DirectX 11 Tessellation

Overview

In the classic game content pipeline geometry is created from triangles meshes. Graphics cards can render triangle meshes very efficiently so it's natural that they directly render the artist generated meshes. Unfortunately this can result in bad quality when not enough triangles are used or in slow rendering when too many triangles are used. Modern graphic cards support hardware tessellation which allows to amplify the triangle count by splitting up some input mesh into a highly tessellated render mesh. This means meshes can be created in some lower triangle density and get refined depending on distance or other properties (e.g. depending on geometry details). This process is programmable which allows to implement displacement mapping.

Left: without tessellation Right: with tesselation and displacement

Tessellation doesn't solve all level of detail problems but for natural objects with medium scale details it works very well. Tessellation should be used with care as graphic card performance can quickly degrading when using many small triangles. Performance characteristics can be different depending on the graphics card vendor.

How to activate

Note: The feature requires DirectX 11 (how to activate can be found here).

The following image shows a material that has tessellation enabled:

The tessellation factor are set to 6 for the edge and 5 for the inner parts of the triangle.

It also uses the displacement mapping as the WorldDisplacement input of the material is used. This material uses the blue channel of a texture to displace in the direction of the normal. This was achieved by a lerp (linear interpolate) that blends between two vectors (min displacement, max displacement). As both vectors are only using the z component it will result in a vector of that form: (0,0,x). This vector is then transformed from tangent to world space by using the VectorTransform node. This is needed as the WorldDisplacement expects it's input in world space. Without using the transform node the displacement would not be aligned to the mesh surface, vertices would move along the world z axis.

Tessellation Mode

Left: Without tessellation Middle: With flat tessellation (more vertices, mostly useful with displacement) Right: With PN triangle tessellation which softens the geometry (the silhouette became more round)

Tessellation Factors

The material input allows to adjust the tessellation on the triangle edges (x) and the the inner part (y). The value specifies how often an edge gets subdivided. A value of 1 means no tessellation. A reasonable number is in range from 2 to 6. The ideal factor (performance vs quality) depends on the input mesh, the displacement content and the desired quality. It can be even different for different parts of the geometry.

Smoothing Groups

The PN triangle tessellation mode also supports hard edges (not part of the original Curved PN triangles) and avoids the cracks that can appear when using hardware tessellation.

UV Seams

Using displacement mapping can results in open edges as the vertices on one side might get moved to different spot than the ones on the other side. This is currently not solved by code but content often can be adjusted to work around this problem. The following image shows (highlighted in red) the area inside the object that opened up because of the described problem.

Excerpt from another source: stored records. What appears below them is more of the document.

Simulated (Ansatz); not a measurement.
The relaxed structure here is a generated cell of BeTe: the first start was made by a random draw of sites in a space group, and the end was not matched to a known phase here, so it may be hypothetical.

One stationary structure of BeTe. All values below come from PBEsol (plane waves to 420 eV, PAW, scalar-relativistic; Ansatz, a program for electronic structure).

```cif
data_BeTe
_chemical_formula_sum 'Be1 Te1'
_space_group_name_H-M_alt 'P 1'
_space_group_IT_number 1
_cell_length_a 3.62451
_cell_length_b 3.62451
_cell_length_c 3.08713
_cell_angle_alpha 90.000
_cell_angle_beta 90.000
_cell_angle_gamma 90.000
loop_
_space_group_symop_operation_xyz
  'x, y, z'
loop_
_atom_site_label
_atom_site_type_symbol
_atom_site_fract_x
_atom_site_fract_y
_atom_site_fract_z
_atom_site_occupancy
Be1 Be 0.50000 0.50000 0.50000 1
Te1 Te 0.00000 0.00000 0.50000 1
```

Dynamic Tessellation Factors

The following material nodes show how the tessellation factor can be connected to the camera distance.

The value of 150 was a tweaked to work well for the mesh it was used on.

Dynamic Displacement

The following image sequence shows the transition of a model in three stages.

Displacement data can be changed over time like other material properties.

Future

The current implementation is not considered to be final. More work needs to be done to simplify the art content creation process and improve performance. Ideally UV seams should not cause cracks in the mesh.